The Australian Securities and Investments Commission (ASIC) recently published a report dealing with consumer experiences with reverse mortgages, and the document made for disturbing reading.
The bottom line is that reverse mortgages are complex products that are not well understood by many consumers.
By implication, this failure to understand reverse mortgages suggests that those providing the explanations are not doing a very good job.
The ASIC report identified a number of problem areas that it said had the “potential to hinder informed decisions and increase the risk of future problems”, including:
n a lack of familiarity with reverse mortgages;
n the complex nature of these financial products and their dissimilarity to other credit products;
n a reluctance to consider the risk of declining health in the future and the impact of this on financial needs; and
n children encouraging their older parents to take out a reverse mortgage or use the funds for the benefit of these children, in inappropriate circumstances.
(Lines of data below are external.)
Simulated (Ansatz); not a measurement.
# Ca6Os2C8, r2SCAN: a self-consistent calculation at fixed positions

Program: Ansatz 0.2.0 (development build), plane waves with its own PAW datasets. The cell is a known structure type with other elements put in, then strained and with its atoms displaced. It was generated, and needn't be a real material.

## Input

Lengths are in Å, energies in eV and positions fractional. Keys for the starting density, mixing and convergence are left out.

It would, of course, be wrong to suggest that the financial services industry has not, via organisations such as the Senior Australians Equity Release Association of Lenders (Sequal), been trying to address the issues identified by ASIC, but there is clearly a long way to go.
What is more, financial planners and others involved in the selling of reverse mortgage products need to understand that the Australian media will not treat them sympathetically when and if consumers claim to have been disadvantaged or to have lost their homes.
Reverse mortgages will always be a tricky product within the Australian financial services landscape simply because this is a nation that holds home-ownership to be both an ideal and a right.
It is, of course, a measure of the amount of money that Australians have tied up in bricks and mortar that, while largely misunderstood, reverse mortgages have grown in popularity.
While those specialising in reverse mortgages will undoubtedly move to defend their approach and the validity of their products, they should nonetheless accept the ASIC report as a cautionary sign that there are things they need to be doing better.
Sequal has consistently sought to raise the bar on standards within the industry. Further work remains to be done.